The trial court concluded that Bush is distinguishable in several important respects and, as a result, does not support Coleman's equal protection claim. We agree. In Bush, the Supreme Court specifically noted that it was not addressing the question of "whether local entities, in the exercise of their expertise, may develop different systems for implementing elections." 531 U.S. at 109. Variations in local practices for implementing absentee voting procedures are, at least in part, the question at issue here. As previously noted, the trial court here found that the disparities in application of the statutory standards on which Coleman relies are the product of local jurisdictions" use of different methods to ensure compliance with the same statutory standards; that jurisdictions adopted policies they deemed necessary to ensure that absentee voting procedures would be available to their residents, in accordance with statutory requirements, given the resources available to them; and that differences in available resources, personnel, procedures, and technology necessarily affected the procedures used by local election officials in reviewing absentee ballots. As we noted previously, Coleman has not demonstrated that these findings are clearly erroneous.

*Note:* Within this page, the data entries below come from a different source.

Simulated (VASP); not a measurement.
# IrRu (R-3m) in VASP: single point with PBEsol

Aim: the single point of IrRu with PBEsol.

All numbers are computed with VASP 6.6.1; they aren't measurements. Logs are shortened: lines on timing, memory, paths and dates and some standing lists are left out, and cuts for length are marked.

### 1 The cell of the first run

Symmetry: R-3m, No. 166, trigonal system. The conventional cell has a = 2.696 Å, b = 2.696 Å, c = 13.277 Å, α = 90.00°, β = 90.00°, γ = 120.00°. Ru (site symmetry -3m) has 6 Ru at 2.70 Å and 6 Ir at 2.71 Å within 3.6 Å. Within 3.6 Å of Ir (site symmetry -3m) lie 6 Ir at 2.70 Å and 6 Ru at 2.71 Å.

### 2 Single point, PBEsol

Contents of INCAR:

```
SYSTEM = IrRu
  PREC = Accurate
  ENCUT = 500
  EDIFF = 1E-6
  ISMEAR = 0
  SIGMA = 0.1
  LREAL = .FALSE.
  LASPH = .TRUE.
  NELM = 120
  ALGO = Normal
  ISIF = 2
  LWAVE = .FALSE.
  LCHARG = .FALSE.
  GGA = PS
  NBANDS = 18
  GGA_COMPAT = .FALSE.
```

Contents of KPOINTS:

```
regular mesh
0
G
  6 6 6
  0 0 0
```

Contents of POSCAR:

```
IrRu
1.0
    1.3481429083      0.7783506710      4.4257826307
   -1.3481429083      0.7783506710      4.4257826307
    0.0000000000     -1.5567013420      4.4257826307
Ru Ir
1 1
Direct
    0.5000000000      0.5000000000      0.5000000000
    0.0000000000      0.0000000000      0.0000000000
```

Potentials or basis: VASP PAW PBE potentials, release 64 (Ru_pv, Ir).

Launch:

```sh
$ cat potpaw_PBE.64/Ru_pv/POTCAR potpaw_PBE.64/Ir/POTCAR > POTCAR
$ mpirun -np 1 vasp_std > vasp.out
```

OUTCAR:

Coleman next contends that the trial court improperly excluded (1) evidence of absentee ballots accepted on election day and in the manual recount that would not satisfy the standards established by the trial court, and (2) evidence of disparities among jurisdictions in their application of the statutory standards governing absentee ballots. We review the trial court's evidentiary rulings for abuse of discretion. See Peterson v. BASF Corp., 711 N.W.2d 470, 482-83 (Minn. 2006).
In enacting section 204C.13, subd. 6, particularly in light of our interpretation of the same language in Bell, the legislature made a policy decision to limit challenges to an absentee ballot, once it is separated from its return envelope and deposited in the ballot box, to challenges based on the face of the ballot. We conclude that the trial court ruled correctly that Minnesota law provides no remedy for wrongly accepted absentee ballot return envelopes once those envelopes have been opened and the ballots inside deposited in the ballot box. Accordingly, we conclude that the court did not abuse its discretion in excluding the evidence.
As we have explained, in order to prevail on his equal protection claim, Coleman was required to prove intentional or purposeful discrimination on the part of either local election officials or the trial court. But Coleman does not contend that the additional evidence he sought to introduce would have proven intentional or purposeful discrimination on the part of any election officials or the trial court. We therefore conclude that in excluding this evidence, the court did not abuse its discretion.
Coleman also claims that the trial court erred in denying his petition for inspection of ballots for certain precincts in which he alleges that double-counting of ballots occurred. The trial court concluded that Coleman had not met his burden to show that an inspection was needed to prepare for trial, noting Coleman's concession at the hearing on the petition that he would be able to prove his case without an inspection, by calling election judges as witnesses and by subpoenaing voter rolls and ballots. The court also concluded that inspections under Minn. Stat. § 209.06 (2008) are limited to the ballots themselves and do not include voter rolls or other election materials sought by Coleman. Finally, the court noted that the parties had already reviewed the ballots during the manual recount.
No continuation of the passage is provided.